Innovation or Improvisation

Education in general and higher education in particular has always been an area of neglect in Pakistan. Mostly, the education system is based on rot learning of decades-old curriculum. Similarly, the higher education system, especially dealing with pure/ applied sciences and engineering has been churning out graduates with limited analytical and creative abilities. Concurrently the industry that employed these scientists and engineers was based on obsolete technology needing little or no analytical skills. Were there any international collaboration, local scientists and engineers’ primary jobs were to do operational maintenance of the imported technologies. When any scientific or technological upgrade was required, foreign experts were called in to do the job, which further limited and inhibited the need for creativity and improvisation.
Fortunately, the scenario of higher education changed with the arrival of President Musharraf, who appointed Prof. Atta-ur-Rehman as head of HEC and provided generous funding to HEC to send competent students abroad for higher studies. For the first time in the history of Pakistan, all and sundry could compete on merit and go abroad to pursue their dreams of higher education. Many of these scholars returned and got employed in local HEIs to increase the local academic talent pool. Thus, a couple of decades later, we have a talented pool of academics who are imparting education on modern lines to the young generation of Pakistan.

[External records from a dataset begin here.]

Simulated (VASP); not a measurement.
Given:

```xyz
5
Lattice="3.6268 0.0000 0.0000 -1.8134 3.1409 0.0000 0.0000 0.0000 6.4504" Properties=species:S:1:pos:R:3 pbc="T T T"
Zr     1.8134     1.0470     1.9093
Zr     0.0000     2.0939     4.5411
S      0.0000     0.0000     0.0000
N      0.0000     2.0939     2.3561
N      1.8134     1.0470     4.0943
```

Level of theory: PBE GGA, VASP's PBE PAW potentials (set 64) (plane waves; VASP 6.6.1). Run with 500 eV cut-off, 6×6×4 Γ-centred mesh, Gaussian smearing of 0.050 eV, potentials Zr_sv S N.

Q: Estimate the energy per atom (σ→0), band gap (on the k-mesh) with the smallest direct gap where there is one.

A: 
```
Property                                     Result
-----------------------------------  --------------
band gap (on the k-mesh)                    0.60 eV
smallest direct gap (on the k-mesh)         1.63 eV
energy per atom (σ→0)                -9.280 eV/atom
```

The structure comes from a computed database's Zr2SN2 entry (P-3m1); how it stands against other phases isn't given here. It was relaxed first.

In the developed world, HEIs are the primary source of innovation and they actively collaborate with industry to further enhance knowledge and develop new technologies. This collaboration is symbiotic. HEIs may develop patents and technologies that are a source of continuous revenue and thus help fund future research, and industrial collaboration also helps academics write papers that are practical and industry-related. Similarly, the industry gets new processes and products by collaborating with academia. Thus, this industry-academia linkage not only is beneficial for the industry but also helps academia build up its knowledge base for future industrial collaborations and endeavours.
Contrary to international practices, while HEIs in our country progressed and prospered on the generous fees of their students, they failed to develop any solid, meaningful connections with the industry. Resultantly, presently, academia has a wealth of academic knowledge but lacks the skills to apply the available knowledge for the benefit of local industry and thus local economy. Most of the linkages revolve around finding placements for their students for undergraduate and master students. Similarly, academia is churning out hundreds of journal papers but their effect in terms of contribution to original knowledge and uplift of local scientific and engineering industry is not very palpable, to say the least. Likewise, the industry has its problems: is intertiatic, risk-averse, complacent and not willing to change. Some entrepreneurs would like to discuss their problems but are not sure how to explain them to academia, which generally lacks industrial research exposure.
To further add to the confusion, in all the academic moots and conferences, academia keeps tossing the word ‘innovation’ around without pining down what ‘innovation’ should mean in our context: a developing country with an obsolete scientific and engineering industry. ‘Innovation’ in a knowledge-based economy is inventing or bringing about something new to the world, which, obviously given our present academic, scientific and industrial capabilities, cannot be the remit of ‘innovation ‘ in our context.
Thus, instead of ‘innovation’, academia and industry needs to synthesise and improvise our existing capabilities to come up with solutions facing our industry. We need to learn from others as well and improvise that learning to our benefit. A very fine and sublime improvisation example is Chandrayaan-3, which recently made a historic landing near Moon’s South Pole. It cost only 74.6 million USD, and instead of going for any fancy, innovative technologies, used simpler, available technologies, and improvised them based on their previous experiences and failures to achieve success and greatness.